Today, we welcome a simply brilliant interview with Simon Hall, the founder of Cafe Theologique. It’s about something beautiful which is at the heart of Revive as a church in Leeds. If you are wondering what we get up to outside of our Sunday meetings, then this would be a good example. We love how Cafe Theologique has evolved and how it integrates ideas with leading, interesting thinkers of our generation.
If you want to know more about the events Simon helps to put on, visit the Facebook page – Cafe Theologique.
For those that don’t know, how would you describe Cafe Theologique?
Cafe Theologique is based on the cafe model of conversation that is very popular in Leeds. In most settings, it’s an opportunity for an academic to share their insights with a wider audience. CT has the additional aim of addressing issues that are often a hurdle to Christian faith, but the format is basically the same: a short talk, conversation around tables, finally a plenary conversation with the speaker.
It happens in a cafe and coffee and cake are a central part of things. I would say that most people that come are Christians who are trying to make sense of their faith, although there are always folk there who don’t have any particular religious commitment.
Can you give some examples of the subjects which have come up in the past?
The topics that come up are a mixture of things that I think are engaging and speakers that I think are excellent, preferably world-leading. It’s only when we have a great subject and a great speaker that I put an event on.

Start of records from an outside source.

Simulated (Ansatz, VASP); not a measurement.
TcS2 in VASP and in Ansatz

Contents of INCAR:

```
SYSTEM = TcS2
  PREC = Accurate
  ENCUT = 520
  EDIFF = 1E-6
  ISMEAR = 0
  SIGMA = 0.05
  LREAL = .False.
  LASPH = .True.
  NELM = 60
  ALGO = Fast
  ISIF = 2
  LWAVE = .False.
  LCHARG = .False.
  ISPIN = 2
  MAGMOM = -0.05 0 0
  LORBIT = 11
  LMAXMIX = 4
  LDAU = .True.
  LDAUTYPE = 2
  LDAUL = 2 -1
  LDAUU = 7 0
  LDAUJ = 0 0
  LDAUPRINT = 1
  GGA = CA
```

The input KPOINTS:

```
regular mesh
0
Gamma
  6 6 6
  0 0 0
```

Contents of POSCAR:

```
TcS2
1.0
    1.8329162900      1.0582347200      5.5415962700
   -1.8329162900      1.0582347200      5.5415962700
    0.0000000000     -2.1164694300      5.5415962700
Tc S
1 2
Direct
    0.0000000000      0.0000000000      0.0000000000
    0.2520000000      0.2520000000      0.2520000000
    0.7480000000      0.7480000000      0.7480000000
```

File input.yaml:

We’ve looked at the role of religion in oppressing women, whether God answers prayer, whether Christians and Muslims worship the same god, what happened on the cross… stuff that people struggle with when it comes to believing in Christianity (which I would say is more complicated than believing in Jesus).
What’s the history of Cafe Theologique?
CT started about 7 years ago. At that time revive had a theology reading group. We were basically a bunch of theology nerds reading Bible commentaries together, and I asked the group (and myself): what would a theology nerd group for spiritual seekers look like? It’s all very simple: I find a speaker, book a venue and put an event on the Facebook page. Now that events mainly sell out we have tickets. It’s not hard to organise.
Have there been any surprises?
I think it is always exciting when someone is welcomed, when their question is validated, when their perspective is celebrated. Just this week we had an attendee who had concocted a version of faith that was – to her – highly heretical and placed her outside Christian orthodoxy.
To be fair, her perspective may be pretty weird to most Christians, but Charlotte our speaker was really affirming to her and included her in a really beautiful way.
Do you find it easy to come up with subjects and / or speakers?
I am a very thinky person, and my belief system needs constant maintenance – even after that there is a lot of faith on top. So if I were to go through just my own struggles with the religion called Christianity that would last a lifetime! It’s harder to find speakers who I feel confident in releasing on our audience: I want them to be genuine experts in their fields, but not come across as belittling people’s questions.
There is a tradition of what’s called apologetics (explaining Christianity) which I find a bit distasteful at times: it can come across as a bit too clever-clever and implies that the listener would believe if only they were clever enough. CT treats everyone as clever, and instead says that in reality the church permits multiple answers to most questions.
Is this the sort of place where you can come with your awkward or controversial questions?
I hope so! Although each time we meet there is one main question, so it’s not a free-for-all. I’ve never seen a full-on fight, everyone is very polite. We have a few simple ground rules that prevent the conversation ending up in the usual dead ends.
Do you need to be an intellectual or “highly-educated” to come along? Is this for nerds or those with theological training?
I tell speakers to aim at a general non-specialised audience at undergraduate level. As I mentioned, the vision of the original cafe meetings is to make academic learning accessible, and we have to be realistic about how that can be done.
Not every brilliant idea can be explained to a child, although maybe we should keep trying!
Do you ever find speakers come along who have a different theology or world view to that of yourself? If you feel a speaker is saying something which is fundamentally wrong, do you call them out?
Simon Hall: I have occasionally asked people to speak and I genuinely don’t know what they’re going to say, I just trust their wisdom, experience and character. I have also invited a speaker that I disagreed with. Part of CT is opening up space to say that it’s OK to not know what we think about certain things, or even to disagree. The Bible is not completely clear on everything.
Lastly, who’ve you got lined up for 2020?
We have two people coming so far this year. Stephen Williams is an expert in bioethics who will be speaking on what AI can teach us about the soul. And Noel Moules will be coming to say whether or not Christianity has something to say about the climate crisis.